I wonder, if people were afforded a second life, how would we choose to live it? Sure, we’d all have a few ideas - rich? perhaps; famous? maybe; beautiful? probably - but if it really came down to it, would our second life be that different from our first? Debates about personal agency and fate aside, would we really be able to live as a different person?
The virtual world, an interactive environment that exists solely on the internet, has been fodder for science fiction stories for many years. While virtual reality may not have reached the stage of complete corporeal submersion in the network, famously depicted in such films as Lawnmower Man and The Matrix, advances in 3d technology provide an opportunity to experience 3d virtual worlds through the creation of an avatar; a digital representation of ourselves.
One of the most popular of these online environments is Second Life, a downloadable program which enables people to customise avatars and walk, fly or teleport to islands created by other users and to communicate using text or voice chat with the 70,000 ‘residents’ from all over the world online at any given time.

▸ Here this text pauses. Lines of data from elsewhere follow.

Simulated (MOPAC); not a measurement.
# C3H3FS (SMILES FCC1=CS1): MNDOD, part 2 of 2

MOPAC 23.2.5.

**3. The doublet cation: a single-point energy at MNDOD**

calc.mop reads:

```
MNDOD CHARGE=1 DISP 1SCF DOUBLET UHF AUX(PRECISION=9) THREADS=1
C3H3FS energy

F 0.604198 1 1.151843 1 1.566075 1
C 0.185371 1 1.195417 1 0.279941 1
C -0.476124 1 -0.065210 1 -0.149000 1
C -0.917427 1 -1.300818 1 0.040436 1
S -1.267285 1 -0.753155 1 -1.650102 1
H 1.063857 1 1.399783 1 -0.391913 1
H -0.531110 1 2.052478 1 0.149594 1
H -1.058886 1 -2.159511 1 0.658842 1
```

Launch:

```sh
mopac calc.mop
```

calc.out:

The National Portrait Gallery’s doppelgänger exhibition is displayed on Portrait Island, a virtual exhibition space in Second Life constructed by the Gallery, and features the work of five leading media artists interested in exploring the concepts of constructed self, identity, truth and illusion in the digital realm. Drawn from the Norse mythology which prophesised that an encounter with your doppelgänger was an omen of impending death, the title of the exhibition reflects the often fearful societal fascination with the ideas of cloning, cyborgs, replicants and avatars. The artworks in the exhibition break down the perceived line that occurs at the computer screen between real life and the digital realm.
In a world dominated by Google, Facebook and Twitter, where the adage ‘You are what you eat’ becomes ‘You are what you tweet’, the artists investigate and challenge the notion of data as a conduit of identity. While this might suggest the arrival of the ‘posthuman’, a humanity defined by digital connectedness, it becomes clear from an exploration of the works in the exhibition that virtual culture is actually profoundly human. Indeed, the similarities between real life and virtual life prompt reconsideration - not of how real virtual interactions are in Second Life, but just how artificial our human connectedness is. The works in doppelgänger act as a mirror to our humanity, reflecting the insecurities, habits and desires that encode our brittle, elaborate and constructed identities.
doppelgänger features the work of Gazira Babeli, Andrew Burrell, Cao Fei, Patrick Lichty and Adam Nash, Christopher Dodds and Justin Clemens. It will be on display on Portrait Island within Second Life from 23 October 2009 – 23 March 2010 and the exhibition can also be explored via the National Portrait Gallery website portrait.gov.au and in the Project Spaces at the Gallery.